As we go here and there our travels often start off on Arizona Rte 179 and the numerous Sedona round-abouts. Passing Tlaquepaque arts and craft village again and again, the group consensus is to make a visit. It fits into Tuesday's schedule. First though, I need how to say the name. Multiple repetitions and I think I have it: tlah-kay-PAH-kay

There's the main village, and Tlaquepaque North, a newly developed expansion on the opposite side of Rte 179. Two men with slow / stop lollipop signs control the traffic for pedestrians hurrying across the road. Be clear, this is a shopping experience with more than 50 art galleries, jewelry shops, specialty shops, and five restaurants.

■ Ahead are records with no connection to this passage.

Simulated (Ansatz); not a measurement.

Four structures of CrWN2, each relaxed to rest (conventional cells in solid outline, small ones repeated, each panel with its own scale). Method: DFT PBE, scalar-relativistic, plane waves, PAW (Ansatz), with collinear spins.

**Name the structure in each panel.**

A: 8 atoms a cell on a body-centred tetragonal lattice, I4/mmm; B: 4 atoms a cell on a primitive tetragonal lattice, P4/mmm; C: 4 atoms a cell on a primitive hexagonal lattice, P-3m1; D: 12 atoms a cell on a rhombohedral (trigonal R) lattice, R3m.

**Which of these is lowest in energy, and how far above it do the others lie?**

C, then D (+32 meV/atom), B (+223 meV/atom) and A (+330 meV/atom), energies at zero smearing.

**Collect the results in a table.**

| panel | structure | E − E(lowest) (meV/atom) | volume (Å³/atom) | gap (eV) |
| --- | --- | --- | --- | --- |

It's not just shops and galleries that make a visit worthwhile. Constructed around existing sycamores on the banks of Oak Creek, Tlaquepaque is a beautiful place to visit, with Spanish-style buildings and details that provide the ambience of a quiet Mexican style village. And flowers.

Mixed plantings with foxgloves on the left, transitioning to snapdragons, dianthus,
pansies, and a few tired primroses. Arizona is not climate-appropriate for primroses.
I think they must have a greenhouse somewhere, for all the potted flowers we saw.

What fascinated me were the small pots of kale, attractively in flower.

If you are looking for a specific gallery or shop, a map is needed. If instead you are just wandering and admiring the architecture - stucco walls, cobble-stoned walkways and magnificent arched entryways from one courtyard to another plaza - then you're fine.


There are splashing sounds from a three tiered courtyard fountain
beneath the dappled shade of sycamore just beginning to leaf out.

Another courtyard also has a fountain, different in pattern with
a somewhat pseudo Mesoamerican design, which carries over

to a small lion-esque statue sitting nearby.

There is art embellishing Tlaquepaque here and there. For example, near the stairs
and under the sycamore there is a statue. It is of Delbert the dragon, and he is

reading a book. Cannot see from this point of view but there is a
small mouse on his shoulder, reading along with him. In bronze.
Available from Mountain Trails Gallery. $75,000. Shipping extra.

Elsewhere there is a wonderful sculpture of a thoughtful frog,
a couple of mushrooms at his feet. What a charming piece.

Glimpse into yet another plaza through a gateway. Pots of greenery,
a tiled wall with fountain, and the wall topped with a series of bells.

There is a cross with embossed pattern on arms and shaft. It is
on the plaza in front of a chapel, occasionally used for weddings.

I peer through the grillwork at the elaborate artwork inside.
Non-denominational, the small chapel can seat 36 guests.

In among the sycamores outside Renee Taylor Gallery there is a garden of kinetic wind spinners made by Lyman Whitaker. Made from copper, stainless steel, steel these are a a diversity of shapes, devices that twirl in the lightest breeze as they catch the movement of the air.

I was especially intrieged by StrataSphere, a different style of wind spinner by Roger Heitzman. Its movement makes me think of gyroscopes within gyroscopes as the entire sculpture takes on a random yet graceful spinning motion in the wind.

And inside, in the Vue Gallery at Renee Taylor Gallery, are some sculptural pieces made of bicycles chains, gears, springs, and other work-a-day parts. I was especially taken with this seahorse, although there was also a very good leaping dolphin.

One item I was hoping to find in Sedona was an empanada press. Where better than in the heart of the Southwest. I figured there would probably be empanada emporiums. Not so. In fact some places where I enquired, "Hast thou an empanada press?" either did not know what it was or offered me a tortilla press in lieu.

Two cookware shops - The Artist's Kitchen in Tlaquepaque North and
Cucina Sedona in the main complex. Lots of items. No empanada press.

A little knob on weathered wood. It is one of a grid of 56 on the gate.
Even small details are imbued with beauty here at Tlaquepaque.

An old sycamore. The building has carefully been built around it. Sense of age.

Old trees. Vine covered wall. Give the feeling that
Tlaquepaque has been here if not for centuries,
for a long time, for more than four plus decades.